Skip to content

Ordered Test Execution

Ordered tests run in source order within a module. This is useful for setup/verify/cleanup flows where the order of steps matters, while still allowing unrelated tests to run in parallel.

Key behavior:

  • Ordered tests run sequentially within the same module.
  • Order is based on source line number (top to bottom in the file).
  • Different ordered modules can run in parallel.
  • Ordering is project-scoped (the same module in different projects does not block).

Apply ordered to a module and all #[tanu::test] inside it will run in source order:

#[tanu::test(ordered)]
mod setup_tests {
    use tanu::eyre;

    #[tanu::test]
    async fn step_1_init() -> eyre::Result<()> {
        Ok(())
    }

    #[tanu::test]
    async fn step_2_setup() -> eyre::Result<()> {
        Ok(())
    }

    #[tanu::test]
    async fn step_3_verify() -> eyre::Result<()> {
        Ok(())
    }

    #[tanu::test]
    async fn step_4_cleanup() -> eyre::Result<()> {
        Ok(())
    }
}

Reordering the functions in the file changes the execution order.
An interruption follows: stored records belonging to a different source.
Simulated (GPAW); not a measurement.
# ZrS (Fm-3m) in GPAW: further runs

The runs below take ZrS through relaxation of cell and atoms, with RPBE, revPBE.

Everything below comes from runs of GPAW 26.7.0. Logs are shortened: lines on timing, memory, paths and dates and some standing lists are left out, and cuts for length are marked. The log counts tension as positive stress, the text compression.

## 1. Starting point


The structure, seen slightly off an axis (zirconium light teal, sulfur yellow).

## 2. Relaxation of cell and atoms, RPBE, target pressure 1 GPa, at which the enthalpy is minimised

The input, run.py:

Interaction with serial groups

ordered implies a per-module serial group (based on module_path!()), so tests in the same ordered module are serialized. If you also specify serial, the ordered grouping takes precedence. Prefer not to combine them.

Parallelism and concurrency

Ordered groups only serialize tests within the same module. Different ordered modules and non-ordered tests still run in parallel, subject to the configured concurrency limit.